However, some architects like Henri Labrouste offer hybrid solutions that involve the use of new materials with traditional materials as in his project La Bibliothèque Sainte Geneviève in Paris where he mixes stone and iron, inviting users to question this duality, and which will lead to the notion of the use of structure in aesthetics also known under the name of Structural Rationalism and which will be introduced by Eugene Viollet-Le-Duc.
The Chicago School
In America, the tragedy of the fire that ravaged the city of Chicago led to the rise of the Chicago School (1870-1910), which took advantage of new materials to rebuild itself. Skyscrapers are the most noticeable structures that emerge with William LeBaron Jenney. These skyscrapers like Marshall Field Warehouse have in fact the metallic structure that makes their height possible, with the apparent use of glass for the showrooms and stone pillars that accentuate their verticality.

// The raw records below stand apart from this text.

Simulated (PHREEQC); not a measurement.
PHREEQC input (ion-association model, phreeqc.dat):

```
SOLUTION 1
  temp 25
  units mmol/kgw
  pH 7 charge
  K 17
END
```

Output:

In parallel with the skyscrapers, the house meadows are developed for the more affluent classes. It is convenient to take as an example The Robie House by Frank Lloyd Wright which by its materials is clad in wood but whose structure is in metal and allows to achieve a free plan and a clear space.
In the course of Art Nouveau (1890-1914) modern materials began to be used in private architecture with Victor Horta in La Maison Autrique in Belgium which presented a composite wall structure mixing steel and stone and La Casa Mila by Antoni Gaudi in Barcelona whose structure is in steel and the facade in stone. Hector Guimard in Le Metro Parisien uses multiple materials such as cast iron, glass, and mesh. This duality thus shows a certain mixture of archaism (old, past) and modernism (new, modern).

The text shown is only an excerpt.